But leaving that aside, I also wonder when all the people pouring money into real estate here start to realize that might  not exactly be a solid long-term investment given the circumstances.
Louisiana will see billions of dollars in increased disaster costs as early as 2030 resulting from the combined effects of global warming and natural processes, according to a new National Climate Assessment report released by the White House on Tuesday (May 6).

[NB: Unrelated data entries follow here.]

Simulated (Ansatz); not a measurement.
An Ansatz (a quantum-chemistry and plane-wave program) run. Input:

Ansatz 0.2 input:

The report also warns that sea level rise – combined with naturally-occurring subsidence – continues to threaten wetlands and land bordering the state’s most populated areas, increasing their risk from storm surges; and that sea level rise driven by human-induced global warming also threatens interstate highways, railroads, ports, airports, oil and gas facilities and water supplies.
There's got to be a point at which the water gets too damn high for the rent to get any too damn higher, right?

1 comment:

yeldarb said...

Don't be silly. You know how this works. The water will get higher and the coast will go away, but eventually the out of town one percent will have hurricane-proof floating houses with access to the flood-protected cultural zones. They'll scoot over from their waterproof compounds to enjoy real live New Orleanians, who live outside the Flooded Zone, probably in like Bogalusa, and subsist on service work in the FPCZs.


The market for those waterproof one percenter houses is gonna BOOM.